Axiata not pulling out of India yet

  • Losses from Indian associate Idea push Axiata into the red
  • Turnaround in India expected around three years from now

 

Axiata not pulling out of India yet

 

MALAYSIA-based regional telco group Axiata Group Bhd (Axiata) appears determined to stay in the Indian market via its investment in Idea Cellular Ltd (Idea), despite market challenges and the group’s recent slip into the red due to losses posted from the Indian telco.

Axiata slipped into the red in the first quarter ended March 31, 2018, recording a net loss of RM147.41 million compared to a net profit of RM239.02 million the previous quarter.

In a statement on May 22, the company attributed the loss to the higher amount of losses from Idea of RM124.3 million as the Indian telecommunications market continued to struggle with the price wars and a hypercompetitive market.

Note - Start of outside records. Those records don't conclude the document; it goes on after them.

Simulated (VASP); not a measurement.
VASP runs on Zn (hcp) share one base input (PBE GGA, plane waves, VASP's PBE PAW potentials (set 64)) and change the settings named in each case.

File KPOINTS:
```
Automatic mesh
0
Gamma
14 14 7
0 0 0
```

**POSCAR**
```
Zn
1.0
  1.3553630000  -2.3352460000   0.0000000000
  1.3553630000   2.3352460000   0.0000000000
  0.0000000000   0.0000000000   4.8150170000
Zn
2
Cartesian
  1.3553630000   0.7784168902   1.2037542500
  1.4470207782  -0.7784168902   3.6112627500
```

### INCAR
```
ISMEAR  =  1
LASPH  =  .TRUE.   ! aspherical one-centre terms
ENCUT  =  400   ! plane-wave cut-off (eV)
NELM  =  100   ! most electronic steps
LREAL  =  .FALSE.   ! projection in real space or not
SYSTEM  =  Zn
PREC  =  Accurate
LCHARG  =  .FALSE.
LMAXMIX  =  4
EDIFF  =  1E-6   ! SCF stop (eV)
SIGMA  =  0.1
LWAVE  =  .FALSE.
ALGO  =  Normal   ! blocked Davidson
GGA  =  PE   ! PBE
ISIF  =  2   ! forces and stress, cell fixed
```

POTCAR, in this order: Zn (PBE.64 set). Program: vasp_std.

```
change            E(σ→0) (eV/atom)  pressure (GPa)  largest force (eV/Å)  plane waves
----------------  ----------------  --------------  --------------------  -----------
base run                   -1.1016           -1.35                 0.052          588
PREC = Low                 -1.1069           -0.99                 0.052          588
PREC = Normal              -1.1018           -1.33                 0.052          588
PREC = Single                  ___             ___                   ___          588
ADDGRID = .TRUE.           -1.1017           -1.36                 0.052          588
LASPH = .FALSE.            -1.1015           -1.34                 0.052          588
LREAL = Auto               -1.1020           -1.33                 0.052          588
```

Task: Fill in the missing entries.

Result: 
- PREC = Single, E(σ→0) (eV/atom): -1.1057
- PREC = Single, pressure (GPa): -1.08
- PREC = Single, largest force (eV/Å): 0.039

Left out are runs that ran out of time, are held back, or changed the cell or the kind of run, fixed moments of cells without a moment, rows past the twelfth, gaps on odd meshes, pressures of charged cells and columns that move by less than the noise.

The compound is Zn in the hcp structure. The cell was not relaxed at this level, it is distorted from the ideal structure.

According to Axiata group chief executive officer and president Jamaludin Ibrahim (pic), India is a 1.2 billion market that is huge and with a close to one billion addressable market, “we are very optimistic”.

“Looking at three to four years from now, there’s no reason to exit India. If however, we find a better investment elsewhere maybe because we want to do broadband in Indonesia or Sri Lanka…do I borrow from the market or do I sell in India and use that money [to fund the venture]?

“There’s no reason to sell, we might as well wait for the industry to get better. If we wanted to sell, it’s because we’d get a better return elsewhere,” he added.

Idea and Vodafone India Limited are currently en route to a merger that will make the merged entity the largest telco in India.

However, ahead of the merger, Axiata did not participate in the new issuance of Idea shares, which caused a loss of dilution from Idea of RM358 million in 1Q 2018 due to its non-participation, reducing Axiata’s stake in Idea from 19.7% to 16.3%. At the point of merger, Axiata’s stake will be further diluted to 8%.

Jamaludin said that the company foresees a technical impairment of between RM2 billion and RM3 billion at the point of the Idea-Vodafone merger.

Speaking to reporters at the press conference on May 23, he said the merger still requires approvals from two Indian authorities and therefore is likely to occur in the coming quarter.

He also said that Axiata was not concerned about the impairment as it was non-cash and would not impact its normalised earnings and dividend-paying ability.

When asked if a turnaround in the Indian telco market was imminent post-merger, he said that they are confident, but not in the short term.

“A lot of things are happening in India, companies are failing and closing down. But beyond two years or three at the very worst, the picture we see is this—after all the bankruptcies and mergers, there will be three companies left: Idea-Vodafone, Bharti Airtel and Reliance Jio.”

He believes that Reliance Jio will cease to be as aggressive as it is today as it needs to monetise its investments.

“The landscape may still be very competitive, but not at the level it is today. Plus there will be merger synergies; we can invest less to get more because it is the merger of the second and third largest player to become the largest telco there. We will have economies of scale, we have synergy benefits from the merger.”

He said that the consolidation of the Indian telco market from 11 to three players and maybe with the rationalisation of the competitive environment, they believe there will be more than a turnaround two to three years from now.

“But to be realistic about it, the next one year will still be a challenge.”

When asked what the outlook is like for Axiata this year, he noted that this year India will be challenging and “cannot be resolved easily”. He added that the group is cautiously optimistic that most of their companies will do well this year.

However due to the technical impairment and if the ringgit is still strong, it will be tough going for the group.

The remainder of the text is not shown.